The Armageddon Rag, by George R. R. Martin
It's rare that I hate a protagonist this much. He's emblematic of that "my 60s generation was the best generation, man!" sort of guy. "Today's music sucks, our music was REAL ROCK! Just listen to the lyrics, man!" He's the type prone to baby boomer self-aggrandizement, but without anything to actually show for it. On one level, it seems like Martin is critiquing this 60s-Golden-Age type, but on another level I think we're actually supposed to buy into his impotent angst and perhaps nod along in approval to his stale witticisms and toothless comebacks.
His friends are scarcely better: we have the ex-radical hippie professor who tries to get into his students' pants, the free-love hippie mama getting in touch with motherhood and mother earth on a dippy commune, the drug-blasted hippie wastoid, and a flabby reunited hippie band it is impossible to care about. Hanging is too good for the lot of them.
A thing we could do without: aging white authors writing about aging white authors who, despite everything, get exotic tail and just accept it like it's their due. Of course the smokin' hot black woman goes for the white author-proxy with nothing going for him, and of course it never occurs to him that this is anything more than the natural order of things. Because he's from the 60s, man.

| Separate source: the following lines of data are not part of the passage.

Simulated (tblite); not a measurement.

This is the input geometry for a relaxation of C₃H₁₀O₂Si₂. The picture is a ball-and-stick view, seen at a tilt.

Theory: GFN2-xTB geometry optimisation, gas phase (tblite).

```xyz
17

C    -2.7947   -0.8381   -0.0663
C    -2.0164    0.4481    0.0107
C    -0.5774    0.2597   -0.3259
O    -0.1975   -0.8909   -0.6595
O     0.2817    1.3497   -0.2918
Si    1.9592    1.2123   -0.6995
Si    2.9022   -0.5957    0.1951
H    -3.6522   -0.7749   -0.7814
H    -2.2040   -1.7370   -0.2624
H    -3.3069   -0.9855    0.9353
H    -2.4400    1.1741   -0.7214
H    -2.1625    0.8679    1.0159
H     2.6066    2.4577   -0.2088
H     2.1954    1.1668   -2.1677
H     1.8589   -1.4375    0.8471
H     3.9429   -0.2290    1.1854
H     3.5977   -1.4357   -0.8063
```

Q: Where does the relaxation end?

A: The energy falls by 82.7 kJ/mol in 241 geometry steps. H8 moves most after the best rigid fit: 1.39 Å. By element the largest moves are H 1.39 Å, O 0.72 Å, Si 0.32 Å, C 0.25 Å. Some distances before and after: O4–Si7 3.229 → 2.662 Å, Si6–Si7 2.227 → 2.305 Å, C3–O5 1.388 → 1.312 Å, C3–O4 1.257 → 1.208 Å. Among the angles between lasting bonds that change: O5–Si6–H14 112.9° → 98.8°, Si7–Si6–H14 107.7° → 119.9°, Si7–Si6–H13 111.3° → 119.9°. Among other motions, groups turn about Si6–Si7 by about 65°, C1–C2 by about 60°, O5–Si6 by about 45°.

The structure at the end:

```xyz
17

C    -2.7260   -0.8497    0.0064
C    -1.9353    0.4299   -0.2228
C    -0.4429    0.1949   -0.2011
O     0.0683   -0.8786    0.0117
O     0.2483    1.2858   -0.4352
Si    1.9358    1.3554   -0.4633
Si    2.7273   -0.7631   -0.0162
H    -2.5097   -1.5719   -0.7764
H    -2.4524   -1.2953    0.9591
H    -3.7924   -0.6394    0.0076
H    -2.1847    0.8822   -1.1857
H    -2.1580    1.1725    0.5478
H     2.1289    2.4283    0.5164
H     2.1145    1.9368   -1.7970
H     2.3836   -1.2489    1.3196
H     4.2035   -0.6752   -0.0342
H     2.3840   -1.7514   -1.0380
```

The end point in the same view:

Another thing we could do without: Martin puts variations of the phrase "Yessa Massa" into way too many scenes. Creepy.
The only way that this book could have been salvaged for me is if the aging hippie and all his friends had their noses rubbed in their collective generational failure, like a pack of dogs who had messed on the carpet. Alternately, I would have accepted a particularly violent demise for the main character. Sadly, I got neither.